Passover seder:

Judeo-Greek in Ioannina, Greece: chova (duty)

Judeo-Arabic in Mossul, Iraq: fassaḥ (verb- conduct the seder)

Yiddish in Lvov/Lemburg, Ukraine: praven/uprichtn dem sayder, saydern (verb- conduct the seder)

(The evening of) searching for and getting rid of chametz:

Yiddish in Bialystok, Poland: di nacht tsi chumets batlen (the night to void chametz); boydek chumets zaan (search for chametz [to be])

Haketía in Tetuan, Morocco: dechamezzar (de-chametz - infinitive verb)

Ladino in Salonica, Greece: des·hamesar (de-chametz), badkamiento (search [badkar]-ing), día de kal hamirá (day of kal chamira - formula renouncing posession of chametz)

Judeo-Arabic in Bengazi, Libya: lilet qto‘ el-ḥamiṣ (night of stopping the chametz)

Judeo-Arabic in Ksar Es-Souk, Morocco: bdikt ḥamiṣ (searching for chametz – also used by women as a curse, meaning ‘may [the person being cursed] become extinct’)

Kosher for Passover food and utensils:

Western Yiddish in Amrichshausen, Germany: yontefdig

Yiddish in Warsaw, Poland: paysechdik

Judeo-Georgian in Tbilisi, Georgia: kasheria pesaxistvin

Jewish Malayalam in Chennamangalam, India: pesaholle sadhangle

Judeo-Arabic in Sana‘a, Yemen: altavaqa almufatra (kashered room for preparing/storing Passover grains)
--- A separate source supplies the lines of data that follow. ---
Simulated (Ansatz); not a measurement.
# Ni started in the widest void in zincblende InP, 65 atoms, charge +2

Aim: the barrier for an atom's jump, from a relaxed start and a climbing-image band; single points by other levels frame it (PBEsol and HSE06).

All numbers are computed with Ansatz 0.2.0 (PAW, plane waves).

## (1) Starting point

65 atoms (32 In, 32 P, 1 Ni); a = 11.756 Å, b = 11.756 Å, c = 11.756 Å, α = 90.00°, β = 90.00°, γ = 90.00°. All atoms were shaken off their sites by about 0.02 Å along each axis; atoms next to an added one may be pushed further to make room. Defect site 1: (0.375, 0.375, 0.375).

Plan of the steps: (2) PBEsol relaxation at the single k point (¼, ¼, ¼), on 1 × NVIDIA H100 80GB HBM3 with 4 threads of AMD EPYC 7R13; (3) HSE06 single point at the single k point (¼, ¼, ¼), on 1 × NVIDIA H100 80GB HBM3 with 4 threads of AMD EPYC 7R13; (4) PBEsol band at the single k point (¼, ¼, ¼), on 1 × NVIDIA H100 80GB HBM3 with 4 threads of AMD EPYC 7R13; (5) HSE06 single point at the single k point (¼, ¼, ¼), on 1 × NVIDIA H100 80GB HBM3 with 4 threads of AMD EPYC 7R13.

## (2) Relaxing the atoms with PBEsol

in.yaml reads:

Jews in most communities use variants of מצה, but here are some additional names for Passover unleavened bread:

Judeo-Tat/Juhuri in Derbent, Dagestan: qoqol

Judeo-Provençal in Comtat Venaissin, France: coudolo

Ladino in Salonika, Greece: sensenya

Judeo-Arabic in Baghdad, Iraq: jərduqayi

Judeo-Arabic in Cairo, Egypt: faṭīr

Judeo-Arabic in Ḥugariyyah, Yemen: mašummōr


Jewish Neo-Aramaic in Zakho, Iraq: ‘ez moshe, qazele mnoshe (Holiday of Moses, He provides Himself [God helps needy people celebrate Passover])

Yiddish in Vilna, Lithuania: Matses un vayn muz zayn, shmalts un eyer – nit zeyer (matzah and wine are a must, chicken fat and eggs – not so much)


In Judeo-Italian, shefok can mean “to vomit,” based on shefoch chamatcha (pour out your wrath) from the seder.

In Ladino the high costs of the holiday are summarized by interpreting Pésah as an acronym for Parás sin hazbón – Money [expenditures] without [keeping an] account.

Some Jews in Arabic-speaking lands avoid eating chickpeas on Passover, even though they eat other kitniyot. One explanation is that hummus (chickpea) and hametz (leavened products forbidden on Passover) sound very similar in Arabic.